Makeda Best is a curator, writer, and historian of American photography. Since 2016, she has served as the Richard L. Menschel Curator of Photography at the Harvard Art Museums. She holds a Ph.D. from Harvard University and a MFA in studio photography from CalArts.

Taylor Davis is a visual artist living in Boston. Davis has exhibited widely, with work included in the 2004 Whitney Biennial. Honors include a Rauschenberg Residency, a Radcliffe Fellowship, an Anonymous Was a Woman Award, and the ICA Boston Foster Prize. Davis is a professor at Massachusetts College of Art and Design and co-chair and faculty at the Milton Avery Graduate School of the Arts at Bard College.

Ruth Erickson is the Mannion Family Curator at the Institute of Contemporary Art, Boston, where she has curated more than a dozen exhibitions, including solo projects with the artists Kevin Beasley, Mark Dion, Wangechi Mutu, Tschabalala Self, and Vivian Suter, as well as traveling group exhibitions on Black Mountain College.

Briony Fer is an art historian who has written extensively on modern and contemporary art. Her research interests have consistently moved between the history of the avant-gardes and the work of contemporary artists, including Gabriel Orozco, Roni Horn, Vija Celmins, and Tacita Dean. She is a professor of the history of art at University College London and a fellow of the British Academy.

Helen Molesworth is a Los Angeles-based writer and curator. She has organized monographic exhibitions of Ruth Asawa, Moyra Davey, Noah Davis, Louise Lawler, Kerry James Marshall, Catherine Opie, and Luc Tuymans among others. She is the author of numerous catalogue essays and her writing has appeared in Artforum, Art Journal, Documents, and October. The recipient of the 2011 Bard Center for Curatorial Studies Award for Curatorial Excellence, in 2021 she received a Guggenheim Fellowship and in 2022 she was awarded The Clark Art Writing Prize.

Jennifer L. Roberts is Elizabeth Cary Agassiz Professor of the Humanities at Harvard University. She is the author of numerous books and essays, including Mirror-Travels: Robert Smithson and History (2004), Jasper Johns/In Press: The Crosshatch Work and the Logic of Print (2012), and Transporting Visions: The Movement of Images in Early America (2014).
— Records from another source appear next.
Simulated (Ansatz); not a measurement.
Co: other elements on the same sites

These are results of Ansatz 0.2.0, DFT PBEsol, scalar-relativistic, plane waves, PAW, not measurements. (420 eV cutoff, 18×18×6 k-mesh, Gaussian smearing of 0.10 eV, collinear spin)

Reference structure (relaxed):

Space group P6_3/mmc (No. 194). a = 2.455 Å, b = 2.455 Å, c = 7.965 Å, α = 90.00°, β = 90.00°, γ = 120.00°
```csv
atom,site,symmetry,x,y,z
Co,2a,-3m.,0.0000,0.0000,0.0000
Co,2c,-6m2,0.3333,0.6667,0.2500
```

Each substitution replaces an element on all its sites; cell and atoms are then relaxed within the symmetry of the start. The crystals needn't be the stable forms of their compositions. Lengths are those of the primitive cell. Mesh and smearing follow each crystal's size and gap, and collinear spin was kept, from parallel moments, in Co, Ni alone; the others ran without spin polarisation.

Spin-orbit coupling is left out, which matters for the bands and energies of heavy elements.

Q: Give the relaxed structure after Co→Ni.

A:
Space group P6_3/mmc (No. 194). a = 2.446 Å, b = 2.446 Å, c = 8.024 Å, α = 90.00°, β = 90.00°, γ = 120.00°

John Yau is an award-winning poet and art critic who has been publishing art criticism since 1978. He is a professor of critical studies at Mason Gross School of the Arts at Rutgers University. After writing for Art in America and Artforum, he served as the arts editor of the Brooklyn Rail from 2006 to 2011, and then began writing for Hyperallergic Weekend.